Mexican farm institute takes note of her achievement. Paras Nath
For Lal Muni Devi, the challenge was to survive on her farming skills without having any land of her own to plough. So the poor, uneducated woman from Azad Nagar village in Patna district used her dank, thatched house to grow mushrooms.
And now she is in a Mexican gallery of top farmers from Asia. A photograph of Lal Muni and the story of her achievement have been put on the website of CIMMYT (www.cimmyt.org/english/wps/news/ 2006/feb/whats_wheat.htm), a well-known Mexican institute engaged in research for improvement of maize and wheat crop.
Lal Muni Devi finds mention as an inspirational farmer among 25 from seven Asian countries.
“I have heard that my photo has been published in America. I want to see it,” said Lal Muni, who wanted to know how she could go to America to see her photo.
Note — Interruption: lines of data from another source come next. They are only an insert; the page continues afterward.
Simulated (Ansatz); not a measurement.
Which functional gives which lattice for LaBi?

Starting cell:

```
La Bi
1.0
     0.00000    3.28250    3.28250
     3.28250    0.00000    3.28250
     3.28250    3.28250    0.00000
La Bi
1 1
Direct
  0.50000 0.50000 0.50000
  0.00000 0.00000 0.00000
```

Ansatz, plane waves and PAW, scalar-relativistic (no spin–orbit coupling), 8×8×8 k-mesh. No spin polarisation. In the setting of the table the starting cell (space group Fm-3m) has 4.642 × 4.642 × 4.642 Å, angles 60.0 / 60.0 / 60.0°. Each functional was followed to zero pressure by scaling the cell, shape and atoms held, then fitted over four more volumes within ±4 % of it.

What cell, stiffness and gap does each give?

Till four years back, Lal Muni used to work for other farmers as a daily labourer. Then instructors from Indian Institute for Agricultural Research (ICAR) brought together 25 women from the village and taught them how to grow mushrooms.
Lal Muni says what made her happy was that she did not need any land to grow mushrooms, a plant she had never even heard of till the ICRA training. It also helped that market was easily available in nearby Patna city.
“I learnt that I could grow mushrooms them in my house and later found that they earned good profit too,” she says with a broad smile.
The reason why she got a compliment from a wheat-promotion agency is that balls of wheat husk are used for growing the mushrooms. Packed in plastic bags, the balls hang in rows under her thatched roof, nourishing the oyster mushroom shoots in the humid setting.